- The Minister was at pains to point out that there is no corruption in the Independent Power Producer Program.
- The assertion that Eskom incurs losses as a result of the Independent Power Producer programme is without foundation, misleading and false.
- Eskom is NOT borrowing money for buying the electricity generated by IPPs or for funding the construction of the IPPs.
- Without the contribution by the renewable energy IPPs, the current load shedding would be much worse.
- The 3 year delay in signing the PPAs created market uncertainty which South Africa cannot afford.
- Coal jobs are at risk in South Africa because of plant decommissioning, not as a result of the REIPP Programme.

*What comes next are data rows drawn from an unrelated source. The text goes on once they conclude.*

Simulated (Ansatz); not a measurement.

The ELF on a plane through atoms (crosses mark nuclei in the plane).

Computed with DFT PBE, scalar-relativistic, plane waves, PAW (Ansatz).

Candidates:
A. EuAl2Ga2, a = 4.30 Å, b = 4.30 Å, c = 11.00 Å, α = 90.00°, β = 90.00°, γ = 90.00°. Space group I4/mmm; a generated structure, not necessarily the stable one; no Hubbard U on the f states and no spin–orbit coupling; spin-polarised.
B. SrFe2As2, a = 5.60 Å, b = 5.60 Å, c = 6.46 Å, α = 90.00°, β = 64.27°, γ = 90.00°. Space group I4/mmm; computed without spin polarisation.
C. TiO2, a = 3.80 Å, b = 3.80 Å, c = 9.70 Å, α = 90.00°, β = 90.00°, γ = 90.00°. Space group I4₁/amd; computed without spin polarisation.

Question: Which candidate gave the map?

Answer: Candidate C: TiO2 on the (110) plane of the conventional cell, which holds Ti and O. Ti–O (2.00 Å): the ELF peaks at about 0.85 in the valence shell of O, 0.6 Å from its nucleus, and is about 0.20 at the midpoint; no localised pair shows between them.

- Big centralised power generation plants will disappear and replaced by distributed generation, mini-grids and batteries.
South Africa’s Energy Minister called a press conference this morning at Tshedimosetso House, Pretoria to laid down the facts and dispel any public discourse regarding the country’s Independent Power Producer Programme (IPP Programme). The Minister reaffirmed that the renewable energy programme is very successful, above board and plays a major role arresting the high negative impact of fossil fuel sources of energy such as oil and coal.
The Minister was at pains to point out that there is no corruption in the Independent Power Producer Program. “The Government has an established procurement office, the Independent Power Producers Office, under the direction and guidance of the Department of Energy and the National Treasury. This mechanism of procuring the Renewable Energy IPP programme is aligned with the Public Finance Management Act (PFMA),” he said.
“The tender process and the awarding of contracts are fair, open and transparent and the security around the evaluation process mitigates the risks of corruption and interference. The evaluation is conducted in a highly secured environment with video and voice recordings and by a multi-disciplinary team of independent external advisers in respect of legal, technical, financial and economic development disciplines. The evaluation reports are thereafter reviewed by independent reviewers for consistency. In addition, each evaluation process is subject to scrutiny and monitoring by a governance and compliance review team comprised of independent audit professionals”.
“All bidders, evaluation teams, review teams as well as governance audit specialists involved are required to complete extensive declarations of conflicts of interest. Bidders are also required to declare that no collusion took place in the preparation of their bids. If any collusion is found to have taken place, the bids will be disqualified”.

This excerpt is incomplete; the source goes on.